Polite Society wastes little time putting us in Ria’s headspace. To lose a sister or close friend to a man’s attention can feel like a betrayal on the grandest scale, and director Nida Manzoor (of We Are Lady Parts fame) infuses this splintering of sisterhood with a bevy of genre references. Sure, Ria is put off by the speed of Lena’s courtship with Salim — they don’t date for very long before they’re engaged — as well as her abrupt change in style. That Lena suddenly trades her extra-large hoodies for “bastard cardigans” and white jeans is just the first of many red flags. But it’s her future mother-in-law, the prim and smirking Raheela (Nimra Bucha), that really sets Ria off.
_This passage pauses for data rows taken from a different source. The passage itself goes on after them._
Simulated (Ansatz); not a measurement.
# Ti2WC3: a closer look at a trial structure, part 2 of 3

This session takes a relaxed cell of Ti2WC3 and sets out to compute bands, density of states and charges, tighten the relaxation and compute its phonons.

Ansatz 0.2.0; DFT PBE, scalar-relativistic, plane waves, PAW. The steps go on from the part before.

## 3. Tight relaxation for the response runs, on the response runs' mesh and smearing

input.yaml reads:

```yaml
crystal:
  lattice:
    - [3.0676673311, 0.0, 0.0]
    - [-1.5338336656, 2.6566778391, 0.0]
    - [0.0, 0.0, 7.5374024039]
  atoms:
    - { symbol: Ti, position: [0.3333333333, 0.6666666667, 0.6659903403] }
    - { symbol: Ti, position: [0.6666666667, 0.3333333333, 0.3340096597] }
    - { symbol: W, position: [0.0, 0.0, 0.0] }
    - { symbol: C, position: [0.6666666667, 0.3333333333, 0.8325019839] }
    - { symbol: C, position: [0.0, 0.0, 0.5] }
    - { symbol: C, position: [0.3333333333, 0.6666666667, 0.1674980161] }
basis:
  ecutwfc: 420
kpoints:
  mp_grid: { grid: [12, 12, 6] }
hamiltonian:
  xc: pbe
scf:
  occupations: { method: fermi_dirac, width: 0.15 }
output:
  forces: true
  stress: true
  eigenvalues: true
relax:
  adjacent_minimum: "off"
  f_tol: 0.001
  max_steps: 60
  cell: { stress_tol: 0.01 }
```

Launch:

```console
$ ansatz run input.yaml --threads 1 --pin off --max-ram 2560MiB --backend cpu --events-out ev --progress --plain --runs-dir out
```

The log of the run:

In Salim’s optics-obsessed mom, Ria sees a villain on par with James Bond’s most diabolical antagonists. Lena’s not cut out to be some well-to-do doctor’s trophy wife. She’s an artist, and Ria has worked hard to affirm her talent and calling. Her engagement tells Ria she’s giving up on her dreams, instead choosing the traditional route, and that’s a fate even more terrifying than anything that goes down in Get Out (though body-snatching themes could also come into play; nothing’s off the table in Polite Society).
Ria’s attempts to separate Lena from her new beau prove fruitless, though she tries everything — from a handful of wacky, Edgar Wright-inspired heists to good old-fashioned blackmail — to save her sister. Her very last bid for Lena’s freedom will culminate at her wedding, where Manzoor and her collaborators crank the genre references up to 11. This film really does have everything: wire-fu combat, some quirky English humor, and dazzling homages to some of Bollywood’s greatest hits. A suspension of disbelief may be required for its many logic-defying sequences, but Polite Society isn’t the first film to take a kitchen-sink approach to its disparate influences and tones.
Quirky genre mash-ups are nothing new. What separates Manzoor’s feature debut from the pack is the effortlessness and exuberance behind every wink and nod. That so much of it rests on Ria’s shoulders is a huge part of its charm: maximalism and mayhem feels right in an angsty coming-of-age.
Through Polite Society’s flawed teen protagonist, Manzoor tells a story of reclaiming one’s inner child. Comparisons to superhero series Ms. Marvel are inevitable, but the former has something the Disney+ series doesn’t: a refreshing dose of sisterhood. Ria’s relationship with Lena remains the film’s focal point, although when their bond is too strained, Ria still has two hilarious friends to fall back on, and a school bully to spar with. Ms. Marvel baddie Nimra Bucha is also in great form as Raheela: she’s able to chew even more scenery and deal just as many blows.
As tempting as it may be to compare them, it’s great to live in a world where two specific tales about the South Asian experience can occupy adjacent genres. Polite Society exists alongside Ms. Marvel, and both are incredible additions to the canon. Even today, filmmakers are still finding new aspects of femininity to explore, and it’s all the better when they use old themes and aesthetics to tell a compelling new story.